Technical Challenge
Solvent bonding is a method of joining thermoplastic polymers that can create a fully-sealed interface without adding additional components.
As shown in Figure 1, solvent bonding involves coating the surfaces with a solvent that partially dissolves the polymers at the interface and softens the surfaces. An optional step is to apply a cement containing a polymer dissolved in the solvent to promote adhesion. The two surfaces are then brought into contact, and the swollen polymers diffuse across the interface, creating a bond. The solvent then evaporates over time, leaving behind a joint made from only the thermoplastics themselves.
Solvent bonding is a good choice for joining materials when a full seal is required between two compatible adherends, such as ABS, PVC, or CPVC piping systems.
A high quality solvent bond depends on many process parameters. Too much solvent or using the wrong solvent can significantly weaken the adherends, resulting in both unwanted deformation of the polymers during the bonding process and a weak joint. Temperature also plays a role in solvent bonding: too high a temperature and the volatile solvent evaporates before a bond can be formed; too low and the plastics won’t join properly. The bonding conditions should be optimized to find the right combinations of solvent, temperature, time, and surface preparation that create a strong joint without compromising the strength of the polymers.

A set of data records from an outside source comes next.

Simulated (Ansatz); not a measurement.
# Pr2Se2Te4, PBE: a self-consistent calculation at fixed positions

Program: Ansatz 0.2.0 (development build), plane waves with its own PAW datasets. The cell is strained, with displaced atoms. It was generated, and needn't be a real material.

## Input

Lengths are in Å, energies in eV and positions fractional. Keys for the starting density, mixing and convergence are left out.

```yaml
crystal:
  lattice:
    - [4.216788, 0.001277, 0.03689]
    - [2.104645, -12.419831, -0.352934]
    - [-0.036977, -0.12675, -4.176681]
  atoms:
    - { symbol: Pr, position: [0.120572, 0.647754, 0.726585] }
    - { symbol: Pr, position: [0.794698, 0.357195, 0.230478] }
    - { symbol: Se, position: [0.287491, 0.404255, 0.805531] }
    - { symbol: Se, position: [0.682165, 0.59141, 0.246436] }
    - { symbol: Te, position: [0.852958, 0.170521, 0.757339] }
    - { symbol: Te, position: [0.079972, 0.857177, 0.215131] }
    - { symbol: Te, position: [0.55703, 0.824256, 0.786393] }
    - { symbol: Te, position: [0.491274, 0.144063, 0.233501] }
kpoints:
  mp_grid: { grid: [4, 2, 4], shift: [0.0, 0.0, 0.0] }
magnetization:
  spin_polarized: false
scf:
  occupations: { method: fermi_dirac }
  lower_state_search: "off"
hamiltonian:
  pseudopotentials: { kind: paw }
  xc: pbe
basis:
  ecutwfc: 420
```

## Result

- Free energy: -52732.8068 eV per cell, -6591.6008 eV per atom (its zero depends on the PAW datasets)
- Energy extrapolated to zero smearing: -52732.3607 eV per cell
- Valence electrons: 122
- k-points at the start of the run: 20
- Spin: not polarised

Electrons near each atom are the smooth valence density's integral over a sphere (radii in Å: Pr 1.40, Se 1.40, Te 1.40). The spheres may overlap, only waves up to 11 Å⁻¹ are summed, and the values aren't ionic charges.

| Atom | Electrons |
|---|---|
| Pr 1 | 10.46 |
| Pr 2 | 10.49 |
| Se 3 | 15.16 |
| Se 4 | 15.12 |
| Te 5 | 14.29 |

Assessing the quality of a solvent bond isn’t always easy. While optical microscopy can be used to assess welding of metals due to the visual markers caused by the heat-affected zone, plastic solvent-bonding does not typically leave behind visible evidence of bond formation. Often, the visible markers that are left behind are misleading and not indications of the joint quality. Therefore, we need to use a different method to analyze the quality of thermoplastic solvent bonding processes and thereby optimize process variables.
Veryst Solution
Using a Fourier-transform infrared (FTIR) microscope, Veryst is able to track the location of individual chemical components of the adherends and obtain a “chemical image” of the solvent-bonded interface. FTIR works by measuring the infrared light absorption properties of molecules, and each molecule has a unique fingerprint of infrared absorption bands. The FTIR microscope collects infrared absorption spectra across the field of view, producing spatially resolved IR spectra.
Figures 2- 5 demonstrate this in a solvent-bonded joint between an ABS and a PVC pipe. The optical image shows that a purple dye embedded in the primer solvent travels approximately 80 µm into the PVC. However, the black-colored ABS pipe prevents observation of dye penetration into the ABS. In addition, the dye penetration is an estimate of how far the solvent penetrates PVC, but not an estimate of the width of the interdiffusion zone between ABS and PVC.
Veryst uses FITR microscopy to measure the material composition across the interface. Figure 3 demonstrates how this works by showing three FTIR spectra taken from the ABS pipe, the PVC pipe, and within the diffusion zone between the two pipes.
PVC has a broad absorption peak at 1425 cm-1, corresponding to CH2 bending. The FTIR spectrum of ABS contains two sharper peaks, one at 1452 cm-1 (CH2 bending) and one centered at 1492 cm-1 (aromatic ring stretching). The spectrum taken within the diffusion zone contains peaks from both ABS and PVC, indicating a mixture of ABS and PVC. PVC and ABS have distinct absorption bands that can be used to estimate the relative concentration of each component. Figure 4 highlights three absorption bands from PVC and ABS: C≡N stretching in ABS (2240 cm-1), C-Cl stretching in PVC (630 cm-1), and a peak from a PVC additive (860 cm-1).
In Figure 5, our analysis demonstrates that while the total width of the diffusion zone is approximately 100 µm, most of the diffusion zone occurs on the ABS side of the interface. However, the PVC additive diffused a longer distance than the PVC molecules themselves. The purple dye, which diffused approximately 78 µm into the PVC side of the joint, is therefore by itself a misleading estimate of the structure of the joint.
An analysis such as FTIR microscopy is required to obtain a more complete understanding of the interdiffusion of the joined polymers and thus the quality of solvent-bonded joints.